Concepts and Repertoires of Living Together (RePLITO)

Published onAug 26, 2021
Knowledge ecologies

The conceptual term of knowledge ecologies draws from Boaventura de Sousa Santos, who introduced “ecologies of knowledges” in his book Epistemologies of the South: Justice against Epistemicide (2014, chapter 7 in particular). Using the term in the sense of de Sousa Santos means to look at concepts with an awareness of their being articulated through different sets of epistemic basics. He not only criticizes the dominant Northern epistemologies, but presents his own epistemological proposal - i.e. epistemologies of the South. This leads, ultimately, to the issue f intercultural translation (ibid., chapter 8), which, in turn, has triggered the subsequent reflections on knowledge ecologies. Speaking about gender equality, for instance, can mean very different things to different people, depending on the epistemic background, language, socialization, experience, and/or narrative commensurability. What follows from this is that concepts need not always be expressed through a one-and-only definition. Also, translating concepts from one language (A) into another (B) can become an act of “morphing meaning” when the knowledge ecologies of A and B are different. I reflect on this briefly here with the example of the notion of “well-being”. A translation from one ecology of knowledge – let us say Western-originated and secular – to another – let us say Islamic and faith-based – shows different connotations when, in the latter case, well-being is defined by employing the principle of tauhîd (“one-ness”, e.g. in the meaning of “unity with God” and submission of one’s own will to God).1 In Western knowledge ecologies, tauhîd does certainly not belong to the defining repertoire for well-being. The understandings of well-being are hence articulated through different sets of epistemic basics – with and without “God”, so to speak. Well-being, then, can be explained by different definitions and translated with particular attention to the (epistemic) environment they pertain to.
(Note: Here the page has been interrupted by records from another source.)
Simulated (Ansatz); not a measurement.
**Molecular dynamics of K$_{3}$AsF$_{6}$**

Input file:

The matter becomes of course more complex when different knowledge ecologies are expected to become recognised, because then they have to be negotiated. I raise an example from my own experience in diverse ecologies of knowledge. When I attended a training of adolescent Indonesian pesantren students that was designed to convey the compatibility of the notion of universal human rights and human rights in Islam in early 2016, two ecologies of knowledge met. It was absolutely agreed upon by students and trainers that the notion of human rights is traceable in the religious sources of Islamic tradition – even though not referred to as “human rights” but introduced by the notion of “objectives of sharî’a” (مقاصد ألشريعة maqâsid al-sharî’a). Doubts about the adoption of human rights as something a person is entitled to claim, however, remained. During the Q & A sessions, several students sought advice from the main trainer (a scholar of Religious Studies) on how to go about in negotiating rights versus obligations. When it is my obligation as a wife to obey my husband, for instance, how do I go about when he beats me and violates my rights as a human being? The trainer, feeling at home in both the discursive worlds of secular human rights and Islamic sharî’a, tried to guide the students in thinking of reconciliatory solutions, which worked out well. But in other cases, reconciliatory reasoning is often absent because actors are trained to follow one sole logic and can only see this one. Having been around for some time in the circles of international development cooperation, I experienced that human rights experts from the West had next to no knowledge about concepts such as tauhîd or maqâsid al-sharî’a, and were thus already rejected and met with suspicion in local contexts when they uttered the very term human rights (which has the smack of being a “secular Western” term in pious communities and is therefore hardly appreciated). That means, many of those working in development cooperation are not at home in both worlds and are unable to convey the idea of reconciliatory thinking in a credible manner.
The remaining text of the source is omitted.